One of the challenges of By Violence Unavenged has been make the world of 1930s Vienna accessible to a non-German speaking reader. Music, and song in particular, has proved an invaluable medium. Austrians love to sing, so the inclusion of song is essential in bringing that culture to life. By Violence Unavenged abounds in songs: lieder, Wienerlieder, anthems, hymns, marching songs, Christmas carols, and music hall ditties. And, no, there is no singing of ‘Eidelweiss’. Some are in the original German, others translated; and I suppose there are going to be quite a lot of endnotes.
Sometimes, however, a song is a useful tool for creating atmosphere and presenting themes, but is dramatically inappropriate. For instance, having a seven year old non-German speaker sing Schubert’s ‘An Die Musik’ in perfect German would be out of place, pretentious, and boring from a dramatic perspective. But, for a seven year old to sing a mondegreen version of the song, now that works!
A mondegreen is a mishearing or misinterpretation of a phrase resulting from the mishearing of a poem or song, in a way that gives it a new meaning. The term was coined in 1954 by American writer Sylvia Wright when recalling how as a girl she had misheard the lyric “…and laid him on the green” in a Scottish ballad as “…and Lady Mondegreen” (https://en.wikipedia.org/wiki/Mondegreen).
Children are brilliant at this form of linguistic corruption. They frequently convert the sounds they hear into words they comprehend and warp the meaning in the process. In the Australian National Anthem, for example, youngsters will patriotically sing ‘Australians all eat ostriches’, instead of ‘Australians all let us rejoice’. One can only wonder what is going on in their heads.

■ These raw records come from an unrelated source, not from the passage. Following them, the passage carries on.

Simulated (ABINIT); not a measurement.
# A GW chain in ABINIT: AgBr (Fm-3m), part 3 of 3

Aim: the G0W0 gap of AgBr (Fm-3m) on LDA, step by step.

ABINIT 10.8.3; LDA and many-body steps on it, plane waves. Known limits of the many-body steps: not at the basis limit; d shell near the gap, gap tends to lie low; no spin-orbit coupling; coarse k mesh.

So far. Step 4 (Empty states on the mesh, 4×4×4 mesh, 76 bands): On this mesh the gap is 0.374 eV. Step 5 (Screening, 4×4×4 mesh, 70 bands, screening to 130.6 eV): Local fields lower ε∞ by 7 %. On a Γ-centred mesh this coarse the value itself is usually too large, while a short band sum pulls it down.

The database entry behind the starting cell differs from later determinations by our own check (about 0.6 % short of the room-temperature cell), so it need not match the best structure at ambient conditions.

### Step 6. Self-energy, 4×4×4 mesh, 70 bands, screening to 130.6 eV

In By Violence Unavenged, a seven year old Phoebe Raye sings her own mondegreen version of Schubert’s ‘An Die Musik’ based on what she has heard of the original German lyrics sung by her father. For the author, it was a fun piece of writing, the result of repeated listening to Dietrich Fischer-Dieskau. For young Phoebe, ‘An Die Musik’ is ‘Handy Music’. This form of corruption, in which music is twisted (innocently and rather humorously in the above instance) prefaces the use of music in In the Hearts of Kings, in which music becomes a very ‘handy’ tool. Whereas in the post World War I world of A Distant Prospect, music restores and heals; in Hearts of Kings music might be a thing of beauty, an ambassador from ‘a better world’, but it is also a means of propaganda and defiance; it might heal, but it is also a poison; it is both creative and destructive; finally, it is critical to survival. As such it reflects the disturbed brave new world of a Europe heading towards another, even more catastrophic war; as well as the conflicted inner world of of the protagonist herself.